Wenge/Ash Body Finishing Plan -- Will This Work?

cleaning up last post to clarify and bump....

Did some experimenting with some ash test scraps, getting a feel for different steps and processes.

Im really questioning the necessity, in this application, about worrying about  grain fill, since im keeping with a pretty natural look for both the wenge and the ash. On the other hand, I do want to protect form humidity changes, shrinkage/warpage etc. and general durability.

So a main question now is  do I need to grain to fill for protective purposes, or is it a strictly aesthetic choice, since no paint or poly is being used?

I'm also wondering -- since some posts  here and elsewhere advocate not finishing wenge at all -- of just dry sanding it to 2000 grit and micromeshing it further, then a few coats of the Danish oil for a final protective sheen. Any pros/cons to this approach, considering the protective concerns mentioned above?

Could  such an approach also work for the ash, with the last oil coats being tinted?

thanks all for looking at this thread again....
Ok, so im finally revisiting this  project!
decided to start  on the ash side; after some test scraps, i did a some Cabot pre-stain conditioner followed by a very light coat of Cabot dark walnut stain, wiped off pretty quickly. Its nice --- makes the grain pop a bit and a nice overall hue without it being too strong, though i can tell from test scraps if i did it thicker or another coat it would complement the tones in the wenge pretty well. Drying pretty good so far, though i see i missed a tiny spot. Did it about 12 hours ago.

Was  planning on a Watco Danish oil finish , but im open to other hand applied possibilities ( not set up for spray).


Have a number of options to play with at this point, especially since the stain color  is pretty light at this stage:

A) grain fill w/clear, sand, restain. This could could give me some flexibility  for final options; may be a Zinser bullseye shellac?

B) oil slurry with Watco Danish oil --- i have  cans of  natural  and  dark walnut, but may want to go with something amberish? will do some testing.

this is a cool stage with some creative possibilites.... y'all chime in, please!    :headbang:  making a trip to Lowe's later in the day...
after this stage, I took a different approach this week, and decided to grain fill slightly via the shellac and sand back method, as detailed on this article I found:

got the Bullseye amber and really loved the color; of course its all sanded back now !
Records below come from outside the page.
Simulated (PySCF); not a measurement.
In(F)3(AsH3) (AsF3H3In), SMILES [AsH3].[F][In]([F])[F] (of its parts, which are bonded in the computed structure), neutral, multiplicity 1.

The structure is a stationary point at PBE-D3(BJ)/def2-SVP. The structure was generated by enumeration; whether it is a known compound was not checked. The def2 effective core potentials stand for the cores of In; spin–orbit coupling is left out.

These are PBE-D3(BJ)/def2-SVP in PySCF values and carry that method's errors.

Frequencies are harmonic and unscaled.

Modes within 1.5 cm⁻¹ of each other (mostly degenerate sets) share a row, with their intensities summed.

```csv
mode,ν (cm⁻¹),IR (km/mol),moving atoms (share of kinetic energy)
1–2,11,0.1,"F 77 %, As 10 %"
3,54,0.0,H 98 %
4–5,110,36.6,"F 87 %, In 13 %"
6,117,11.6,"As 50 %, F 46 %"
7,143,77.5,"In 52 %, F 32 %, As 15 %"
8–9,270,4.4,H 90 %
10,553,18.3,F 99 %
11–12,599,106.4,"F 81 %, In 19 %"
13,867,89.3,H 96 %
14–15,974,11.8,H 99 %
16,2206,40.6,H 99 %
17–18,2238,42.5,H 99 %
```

Nice thing about this trick is the drying time: i got the level fill i wanted in about two nights.
I've sanded back, up to 600 grit, but its taken off some of the dark walnut stain and there is a tad bit of unevenness where some of the shellac remains, but not bad - i actually think it looks kind of interesting, as its very subtle, not blotchy.

have a few options at this point:
A) another quick light  brush of stain to soften the white that i sanded back down to, then  do the actual finishing with the shellac;
B) as above, but skip the stain;
C) forge ahead with either  the dark walnut or natural Watco Danish oil. could i add a final  topcoat of shellac after that?

for the 'dark side', that wenge is just  such a nice feel and look, that i think ill just sand  and burnish the raw wood through all the micromesh levels and call it a day, but i am considering to top that off with on or two coats of  either the matrual watco or a clear shellac, just as a protector.

update: tried finish it off with just the shellac, but it was much too orange, so i sanded that off with denatured alcohol and 320; consideriing it just another time consuming layer of grain fill :)

Then  did a couple of layers of stain to soften the white, then went with the Watco danish oil... I have about 3 to 5 coats on it.Did the first few about  4 to 6 hours apart or so, the other s about 24 hours in between.I know the first few are  longer than then can's  specified drying time, but not quite as long as some of the other times recommended here. However, since I did NOT do the "flood and wait 30 minutes then wipe excess" process, but rather the "semi French polish with oil" approach i've read about here and elsewhere, i figured it would be ample enough. The technique was  to put the oil on a rag or paper towel and rub it in fairly strongly as i went, rather than just wiping it on and letting it sit -- in essence wiping off the excess as i went. If it got uneven or weird, i'd control or thin with a rag dipped in mineral spirits.

it's been a bout a week since i did the last coat -- looking good, nice shine. Doesnt feel tacky to the touch, but doesnt quite feel fully cured either --  feels a bit grainy , for lack of a better term.  Also looks a bit " soft", like it needs a few more layers for durability.

Question is how to proceed from here to finish it of ---  Apply  a few more coats, dry sanding in between? Wet sand a few more coats?
Im also considering a final topcoat, when all is done,  of the Bullseye clear dewaxed shellac.

any thoughts and ideas for the next stage are needed and welcome! Thanks in advance...

*bump again*  -- need some feedback here, if folks don't mind...

quick sum, so you dont have to read through the whole thread...

swamp ash back:

1) Cabot pre-stain conditioner followed by a very light coat of Cabot dark walnut stain

2) grain filled w/ bullseye amber shellac and sandback, several times

3) tried to finish off  w/ that shellac, but was too orange; sanded that off  ( considering  it another level of step 2). Restained after sanding.

4) Watco dark walnut danish oil, applied by  rubbing in hard and wiping excess as i went ( quasi-French polish approach, as opposed to 'flood and sit"). About 3 to 5 coats. !st couple of coats about 6 to 8 hours apart, then about  24 hours in between. No sanding in between any of the coats.

I've let it sit for about a month; there's  a few tiny  pin head size knobs, which might be oil seepage/residue/dust, but doesnt appear to be anything that a good  #400 cleaning / sanding won't smooth out. Overall,  needs some sanding at this stage anyway.

Sorry for the cell phone pic :)


Sheen is somewhere between matte and satin, which is fine with me, but overall seems to not have enough protection or build at this stage.

question: continue building  with the oil, sanding in between? if so, wet or dry sand?  Or, topcoat now with clear shellac? Taking in all ideas...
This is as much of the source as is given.